Pakistan’s Cross-Border Strikes Confirm Its Anti-Terrorist Commitment
Whatever one might wonder about the new coalition authorities’ foreign policy, and a lot remains to be clarified such as their envisioned policy towards Russia after former Prime Minister Khan claimed that the close ties that he cultivated with that country were one of the reasons why the US allegedly wanted to oust him, there’s no doubt that The Establishment hasn’t wavered one bit in ensuring Pakistan’s objectively existing national security interests.
Pakistan reportedly carried out cross-border strikes against the Tehreek-i-Taliban Pakistan (TTP), an extremist group designated as terrorists by Islamabad, over the weekend. This banned group has received shelter in Taliban-controlled Afghanistan, from where it’s begun launching a spate of terrorist attacks against the Pakistan Armed Forces (PAF). The most recent one was late last week and ended up martyring seven soldiers. That’s supposedly what prompted the PAF to decisively strike back against those terrorists, which also resulted in Islamabad warning their Taliban partners against letting the TTP operate with impunity from Afghan soil to carry out attacks against Pakistan.

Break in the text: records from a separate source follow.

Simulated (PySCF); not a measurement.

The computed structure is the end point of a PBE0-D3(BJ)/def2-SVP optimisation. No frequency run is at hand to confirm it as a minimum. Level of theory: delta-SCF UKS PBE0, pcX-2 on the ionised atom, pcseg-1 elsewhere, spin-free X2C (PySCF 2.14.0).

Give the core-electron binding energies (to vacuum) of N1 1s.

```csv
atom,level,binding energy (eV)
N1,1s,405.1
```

Last weekend’s retaliatory strike should hopefully compel the Taliban to dislodge these terrorists. This de facto national liberation movement is still under UNSC sanctions for its connection to terrorism and is struggling to win formal legitimacy after it swept back to power in Afghanistan during the US’ chaotic evacuation from that war-torn country last August. Washington froze all of that state’s assets within its jurisdiction, which in turn exacerbated its ever-worsening humanitarian crisis that could result in profound regional instability if it isn’t resolved as soon as possible. Even worse, Afghanistan seems to be once again becoming a terrorist haven after the TTP found refuge there to plot attacks against Pakistan.
This is a pressing national security concern for that “Major Non-NATO Ally”, which is presently in the midst of its worst political crisis in years following the ouster of former Prime Minister Imran Khan under very scandalous circumstances and the massive nationwide rallies that have been staged in his support since then. Nevertheless, in spite of these domestic political developments, Pakistan’s military-intelligence structures –known in that country’s parlance as The Establishment—remain committed to their sacred duty of ensuring their country’s security against domestic and international threats as proven by the PAF’s reported cross-border anti-terrorist strikes against the TTP.
It’s crucial for Pakistanis and foreign observers alike never to lose sight of the fact that this country’s armed forces are responsible for its continued existence throughout the decades. Without its world-class military-intelligence structures, Pakistan probably would have ceased to exist by now. The relevance of this fact to the present context is that they’re actively ensuring the country’s security from Afghan-emanating terrorist threats that could worsen its internal instability if these forces aren’t thwarted. Accordingly, these structures should always be held in the highest of respect by all no matter what some might speculate about their upper echelon’s role in the recent change of government.
Whatever one might wonder about the new coalition authorities’ foreign policy, and a lot remains to be clarified such as their envisioned policy towards Russia after former Prime Minister Khan claimed that the close ties that he cultivated with that country were one of the reasons why the US allegedly wanted to oust him, there’s no doubt that The Establishment hasn’t wavered one bit in ensuring Pakistan’s objectively existing national security interests. This should serve as a relief for those who were worried about whether speculative US influence over the new coalition authorities might immediately endanger their country. No matter what, The Establishment will never become soft on terrorism.